Thursday, 12 February 2026

Dialogue as Ontological Craft: V The Limits of Dialogue in the Presence of Violence

Dialogue, throughout this series, has been treated as disciplined participation in structured potential — a practice of precise cutting, calibrated perturbation, and survivable instability.

But this account presupposes something fragile.

It presupposes the continued existence of a shared field.

What happens when that field is destroyed?

This movement confronts the limit case: violence.


1. Violence as Collapse of Shared Potential

Dialogue depends on minimal mutual recognition. Participants must acknowledge one another as legitimate positions within the field.

Violence negates that recognition.

Not merely rhetorical hostility.
Not even severe disagreement.

Violence is the imposition of closure through force.

It eliminates the other not by counter-cutting within the field, but by attempting to remove the other as a participant altogether.

In such conditions, the structured potential necessary for dialogue contracts radically.

The field becomes unilateral.


2. Coercion and the False Appearance of Order

Violence need not be spectacular.

It may appear as:

  • Criminalisation of speech,

  • Surveillance and intimidation,

  • Economic punishment for dissent,

  • Legal narrowing of permissible positions.

These forms do not always look like violence. They may present themselves as order, legality, stability.

But where participation carries disproportionate threat, dialogue is no longer co-individuation.

It becomes compliance management.

The outward form of dialogue may remain. The ontological conditions do not.


3. When Dialogue Becomes Complicity

A difficult question arises.

If one party uses force to restrict the field, does continued participation preserve openness — or legitimise its contraction?

Dialogue can, in certain conditions, be weaponised:

  • To create the appearance of fairness,

  • To delay material change,

  • To absorb resistance without structural alteration.

Craft therefore includes discernment.

There are situations where disciplined participation deepens possibility.

And there are situations where participation stabilises injustice.

The difference is not always visible from within the exchange.


4. Refusal as Ontological Act

If dialogue is cut within structured potential, refusal is also a cut.

Withdrawal, boycott, silence, non-cooperation — these are not absences of action. They are strategic reconfigurations of the field.

Refusal may function to:

  • Expose the absence of genuine reciprocity,

  • Deny legitimacy to coercive architectures,

  • Or preserve one’s own structuring integrity under threat.

Refusal is not the opposite of dialogue.

It is sometimes the condition for its future restoration.


5. The Minimum Condition for Dialogue

For dialogue to function as ontological craft, at least three conditions must hold:

  1. Participants are not existentially threatened by participation.

  2. Positions are not pre-emptively criminalised as such.

  3. Perturbation does not automatically trigger elimination.

Where these conditions fail, dialogue cannot sustain co-individuation.
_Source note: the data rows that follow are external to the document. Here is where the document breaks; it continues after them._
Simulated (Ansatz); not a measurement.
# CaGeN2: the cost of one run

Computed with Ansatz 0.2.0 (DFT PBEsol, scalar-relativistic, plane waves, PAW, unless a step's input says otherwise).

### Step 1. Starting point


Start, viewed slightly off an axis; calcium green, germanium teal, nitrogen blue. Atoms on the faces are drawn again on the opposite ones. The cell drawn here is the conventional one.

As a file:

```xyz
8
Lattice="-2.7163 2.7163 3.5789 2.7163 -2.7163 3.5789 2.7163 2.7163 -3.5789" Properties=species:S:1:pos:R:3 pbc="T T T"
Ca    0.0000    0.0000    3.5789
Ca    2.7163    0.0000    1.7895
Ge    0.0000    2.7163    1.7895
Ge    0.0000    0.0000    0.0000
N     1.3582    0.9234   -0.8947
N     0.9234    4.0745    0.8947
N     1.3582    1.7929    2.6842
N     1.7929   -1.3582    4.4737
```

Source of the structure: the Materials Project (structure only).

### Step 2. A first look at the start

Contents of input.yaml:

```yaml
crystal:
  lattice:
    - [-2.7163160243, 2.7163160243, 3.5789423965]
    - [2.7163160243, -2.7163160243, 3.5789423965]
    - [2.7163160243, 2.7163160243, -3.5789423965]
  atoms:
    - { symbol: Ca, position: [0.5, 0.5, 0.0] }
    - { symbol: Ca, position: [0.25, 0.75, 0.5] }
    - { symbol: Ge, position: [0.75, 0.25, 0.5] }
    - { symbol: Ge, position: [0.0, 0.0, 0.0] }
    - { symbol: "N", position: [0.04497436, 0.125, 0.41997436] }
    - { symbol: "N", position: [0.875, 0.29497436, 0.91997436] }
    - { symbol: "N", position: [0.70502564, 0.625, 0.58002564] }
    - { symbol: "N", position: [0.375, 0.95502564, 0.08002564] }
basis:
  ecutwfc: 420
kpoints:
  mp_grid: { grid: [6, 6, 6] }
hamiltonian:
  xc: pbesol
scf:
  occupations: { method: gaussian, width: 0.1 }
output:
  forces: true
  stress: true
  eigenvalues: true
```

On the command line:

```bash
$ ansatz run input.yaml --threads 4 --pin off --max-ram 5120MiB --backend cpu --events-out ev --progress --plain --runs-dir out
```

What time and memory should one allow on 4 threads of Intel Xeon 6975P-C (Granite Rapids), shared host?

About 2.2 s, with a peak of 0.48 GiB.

It may persist rhetorically, but ontologically it has collapsed.


6. Violence and the Temptation of Retaliation

When dialogue collapses under violence, another temptation emerges: to respond in kind.

If the field has been forcibly narrowed, one may attempt to impose an alternative closure through counter-force.

At that point, the logic shifts entirely.

Dialogue gives way to struggle over material control of the field itself.

This may be historically understandable. It may even be judged necessary in certain contexts.

But it is no longer dialogue.

Craft requires clarity about this distinction.


7. The Fragility of the Practice

This series has treated dialogue as ontological craft — disciplined, precise, ethically demanding.

Movement V reveals its fragility.

Dialogue is not guaranteed.
It is not self-sustaining.
It is not immune to coercion.

It depends on conditions that can be eroded, manipulated, or destroyed.

To practise dialogue under such conditions requires courage.

To recognise when it is no longer possible requires equal courage.


8. The Closing Question

If dialogue is an ontological practice that actualises structured potential, and if violence marks its limit, then the preservation of dialogue becomes more than a conversational preference.

It becomes a political and ethical task.

The series began by arguing that dialogue is not exchange but event.

It ends by acknowledging that events require conditions.

The question that remains is not theoretical:

How do we protect the conditions under which dialogue can still occur?

That question does not close the discussion.

It reopens it — beyond craft, into responsibility.